ABIDING IN CHRIST
My Part in sanctification as it relates to Abiding in the God-head – Part 3
“Jesus said, ‘He who abides in Me, and I in him, bears much fruit.’ Our challenge is not to bear fruit, but to abide” Charles F. Stanley (ref#230, p63).
“It is impossible to abide in him, unless we are first of all in him—vitally united to him by faith. [O]ur first care must be to get an interest in Christ, and our continued care must be to abide in him” Charles Ross (ref#241, p122).
“[T]hat which we have seen and heard we proclaim also to you, so that you too may have fellowship with us; and indeed our fellowship is with the Father and with his Son Jesus Christ” (1 John 1:3 ESV).

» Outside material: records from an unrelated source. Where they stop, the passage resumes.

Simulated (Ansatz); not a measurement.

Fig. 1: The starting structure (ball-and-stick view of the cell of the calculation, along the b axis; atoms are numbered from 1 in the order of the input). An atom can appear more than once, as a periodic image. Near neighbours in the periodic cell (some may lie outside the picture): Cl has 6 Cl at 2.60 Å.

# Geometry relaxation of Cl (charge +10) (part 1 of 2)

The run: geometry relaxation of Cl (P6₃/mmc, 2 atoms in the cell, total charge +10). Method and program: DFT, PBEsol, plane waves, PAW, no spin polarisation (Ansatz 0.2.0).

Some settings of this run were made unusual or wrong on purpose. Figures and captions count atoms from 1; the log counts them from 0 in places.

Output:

“What does fellowship mean? To be in a state of fellowship means that we share in things. We are partakers or, if you life, partners—that idea is there intrinsically in the word. That means something like this: The Christian is one who has become a sharer in the life of God” Martyn Lloyd-Jones (ref#189, Sept 22nd).
“[W]hat is it to abide in Christ? It implies for one thing it’s a continued sense of need of him. [I]t implies also an abiding perception of Christ’s all-sufficiency and glory. Christians growing in poverty of spirit lies in this, that Christ is his. [T]o abide in Christ is to depend upon him—to trust in him—to adhere to him to the end. And this union is mutual. [J]ust as truly as the soul is to abide in Christ, so Christ is to abide in the soul—Christ in the soul through the indwelling Spirit, and the soul in Christ by faith” Charles Ross (ref#241, p123).
“Jesus says: ‘Even as the Father hath loved me, I also have loved you.’ What, then, is the love wherewith the Father loves the Son? Not surely the love of pity and compassion, but that of complacency and delight. Of the like nature is the love of Jesus to his people. It is true indeed, that he loved them with a love of pity and compassion, when they were in their low and lost estate—when they were in the filthiness of sin; but it is also a most blessed truth that ever since he made them ‘his own’ by his effectual grace—ever since he clothed them with his righteousness and made them the temples of his Holy Spirit—he regards them with peculiar satisfaction and delight” Charles Ross (ref#241, p129).
“[I]t is this love of complacency and delight on the part of Jesus, in which we are exhorted to ‘continue,’ or rather to ‘abide.’” Charles Ross (ref#241, p130).
“Christians are not merely people who are a little bit better than they once were and who have just added certain things to their lives. Rather, they are men and women who have received the divine life” Martyn Lloyd-Jones (ref#189, Sept 22nd).